What’s in a coffee bean?

by Cole Dittmer
Wednesday, March 19, 2014

Staff photo by Cole Dittmer 

Scott McLean, Port City Java director of roasting, demonstrates how the largest coffee roaster, “Amber,” churns out loads of roasted single-origin beans from around the world during a tour of the facility Saturday, March 15.


To give customers a look behind the scenes and to spread awareness about what goes into every cup of coffee served, one Saturday a month Port City Java holds tours of its roasting facility. 

Although coffee is the second most valuable traded commodity and third most consumed beverage globally, CEO Steven Schnitzler said a majority of those who come on the tour have no idea how much intensive work goes into the final product. 

Schnitzler leads the Saturday tours with director of roasting Scott McLean.

It takes four years for a coffee tree to bear fruit. Each harvesting season consists of three months of nonstop work for the harvesters and farmers in countries like Costa Rica, Columbia, Brazil, Sumatra, Ethiopia and Kenya. 

 “It is not uncommon to see $5 cups of brewed coffee but it amazes me that every single cup of coffee is not $5, because it is a ridiculous amount of work and it is almost all manual,” Schnitzler said. “Everybody who has come on this tour so far has loved it and most folks say, ‘I had no idea.’ We figured that is where the biggest education is.”

While showing off all the varieties of single-origin imported beans, Schnitzler said the Port City Java house roast went from using one to a combination of three different single-origin coffees a few years ago. 

“What we discovered was that, like any natural crop product, you have good years and bad years,” he said. “In order to have your coffee taste the same all the time we went to a blending, so we can increase or decrease some of the proportions to keep it exactly the same.” 

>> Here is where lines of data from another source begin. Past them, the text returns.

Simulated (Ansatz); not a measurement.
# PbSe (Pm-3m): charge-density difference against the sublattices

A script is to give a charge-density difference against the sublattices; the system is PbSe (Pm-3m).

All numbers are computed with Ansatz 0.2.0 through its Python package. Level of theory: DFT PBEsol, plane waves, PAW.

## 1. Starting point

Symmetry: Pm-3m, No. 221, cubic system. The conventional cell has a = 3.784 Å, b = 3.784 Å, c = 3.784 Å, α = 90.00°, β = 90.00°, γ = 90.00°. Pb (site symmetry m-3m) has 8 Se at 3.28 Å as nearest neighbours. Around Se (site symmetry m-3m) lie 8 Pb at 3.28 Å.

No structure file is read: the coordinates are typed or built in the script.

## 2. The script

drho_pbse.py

Set off in a separate room is the Free Trade organic coffee roaster and production area. Schnitzler said 20 percent of every dollar made in the coffee industry goes to coffee houses and retailers like Port City Java, but only 10 percent returns to the coffee producers and farmers. 

“It does increase the price of coffee, especially for [Free Trade organic] coffee, but this helps get the revenue back to the producers in an industry that is notoriously bad to its producers and farmers,” Schnitzler said. “It is crucial that we keep this a viable means of income for them because if it isn’t then it is going to be taken over by big agri-business.”

New for Port City Java in 2014 will be an Oleander Drive relocation when the café in Arboretum Centre moves to the former Dunkin’ Donuts building at 5709 Oleander Drive. Schnitzler said at the earliest the new café would be open by mid-May. 

Another new addition to the cafés will be a single-origin, reserve Columbian coffee. Schnitzler said the coffee would be more expensive because only 10 bags of the coffee were produced, of which Port City Java purchased two.

“The more educated our consumer is, the more likely we are going to have a market for things like that reserve coffee because they will understand why that coffee costs so much,” he said. “So aside from us just loving to share the knowledge and being coffee geeks, there is a self-serving means to hosting these tours.”